Caroline Chisholm: Though married with a young family she responded to a pressing social need
English Catholic Heroines
edited by Joanna Bogle
Gracewing, £9.99
This book is the companion volume to English Catholic Heroes edited by John Jolliffe and published last year. It is particularly welcome in the present climate when women in general seem to have forgotten the “feminine genius” so beautifully articulated by John Paul II, and when some women are in confusion and anger over the Catholic Church’s response to the question of women’s ordination. Only recently I listened to a radio programme on my car radio that talked yet again about how tolerant the Church of England is towards the many strange bedfellows that slumber under its benign coverlet – including those women now wanting to be bishops.

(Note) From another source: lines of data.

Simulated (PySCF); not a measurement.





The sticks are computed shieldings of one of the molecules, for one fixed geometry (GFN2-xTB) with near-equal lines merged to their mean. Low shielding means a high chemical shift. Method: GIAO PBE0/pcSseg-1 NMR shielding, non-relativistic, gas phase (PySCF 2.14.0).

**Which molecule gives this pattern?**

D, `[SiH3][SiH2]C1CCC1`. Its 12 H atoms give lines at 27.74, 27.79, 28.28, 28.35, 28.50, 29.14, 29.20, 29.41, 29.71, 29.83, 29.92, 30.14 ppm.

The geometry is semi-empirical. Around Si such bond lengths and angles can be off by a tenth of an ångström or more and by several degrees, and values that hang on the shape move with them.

As Joanna Bogle indicates in her introduction to this wonderfully heterogeneous group of women, they all found fulfilment as women in the Church without seeking a distinct hierarchical role. Their number spans many centuries, beginning with the early medieval period, through the Reformation and the long period following
it before the restoration of the hierarchy in 1850, down to the present day.
Some, like St Margaret of Scotland (born a Saxon), are well known; others, like Elizabeth Cellier, 17th-century convert and midwife, or Frances Wootten, widow, friend of Cardinal Newman and matron at the Oratory School he founded, are here given due recognition.
Sister Andrea of the Sisters of the Gospel of Life writes of St Margaret that “she used what she had been given to enrich the lives of others”. This could be said of all the vivid and attractive personalities found in these pages.
Dr Tracey Rowland, who contributes the chapter on Lady Margaret Beaufort, friend of St John Fisher and grandmother of Henry VIII, wittily sums up the opportunities available in describing her subject as coming from “a long litany of aristocratic Catholic women... who found themselves married off to some pagan warlord whom they managed to civilise through a mixture of tenderness, heroic patience and shrewd strategic planning”. Omitting the word “aristocratic” – has anything changed?
Lucy Underwood deftly summarises the complicated political history surrounding the tragic figure of Blessed Margaret Pole, concluding that “opinions still differ as to whether she was killed for her lineage, her faith, her son or her politics”. An even more tragic figure is Mary Tudor, rightly included here, whose unhappy reputation is rescued by Fr Antony Conlon.
Mac Mclernon, who writes about the Elizabethan martyr, St Anne Line, admits that at first she thought her subject, along with saints Margaret Clitherow and Margaret Ward, were “pretty insipid characters”. She discovered that there is nothing insipid about freely submitting to brutal judicial execution.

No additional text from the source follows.